Pope explains what the opening lines of the Apocalypse can teach us about prayer
The Pope made a short visit to the Vatican to lead Wednesday’s general audience. With roughly 7,000 people in attendance, the Pope talked about the opening lines of the Apocalypse, by explaining the power of prayer. Benedict XVI said prayer is much more than just words and requests, but rather it’s a way to speak with God and to listen to Him. After the general audience, the Pope returned to his summer residence of Castel Gandolfo.
FULL CATECHESIS IN ENGLISH:
Dear Brothers and Sisters,
“Today we consider the theme of prayer as found at the start of the Book of Revelation, also known as the Apocalypse. In some ways, it is a difficult book, but it contains many riches. Even the opening verses of the Book contain a great deal: they tell us that prayer means, above all, listening to the God who speaks to us.
Today, amid the din of so many useless words, many people have lost the habit of listening, even to God’s word. The opening lines of the Apocalypse teach us that prayer is not just more words, asking God to grant our various needs, but rather it must begin as praise to God for his love, and for his gift of Jesus Christ, who has brought us strength, hope and salvation.
We are to welcome Jesus into our lives, to proclaim our “Yes!” to Christ and to nourish and deepen our Christian living. Constant prayer will reveal to us the meaning of God’s presence in our lives and in history. Prayer with others, liturgical prayer in particular, will deepen our awareness of the crucified and risen Jesus in our midst. Thus, the more we know, love and follow Christ, the more we will want to meet him in prayer, for he is the peace, hope and strength of our lives.

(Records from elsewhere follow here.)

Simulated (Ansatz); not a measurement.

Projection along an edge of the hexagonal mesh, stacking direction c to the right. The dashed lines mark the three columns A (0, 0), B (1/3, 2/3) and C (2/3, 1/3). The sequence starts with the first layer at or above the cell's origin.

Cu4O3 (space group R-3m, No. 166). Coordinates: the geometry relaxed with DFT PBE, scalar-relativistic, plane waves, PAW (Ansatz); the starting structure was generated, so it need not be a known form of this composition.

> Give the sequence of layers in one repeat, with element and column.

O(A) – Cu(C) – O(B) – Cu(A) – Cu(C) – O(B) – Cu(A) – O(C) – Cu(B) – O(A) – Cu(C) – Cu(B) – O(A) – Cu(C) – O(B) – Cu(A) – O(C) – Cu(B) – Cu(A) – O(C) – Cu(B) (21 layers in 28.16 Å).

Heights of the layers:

I am pleased to welcome all the English-speaking pilgrims and visitors present today, including those from England, Indonesia, Japan, the Philippines, and the United States. I am especially pleased to welcome the group of Missionary Sisters Servants of the Holy Spirit as well as the young men and women of the Focolare Movement who have been participating in this year’s Genfest in Budapest. Dear young people, you have taken to heart Christ’s call to promote unity in the human family by courageously building bridges.
I therefore encourage you: be strong in your Catholic faith; and let the simple joy, the pure love, and the profound peace that come from the encounter with Jesus Christ make you radiant witnesses of the Good News before the young people of your own lands. God bless all of you abundantly!”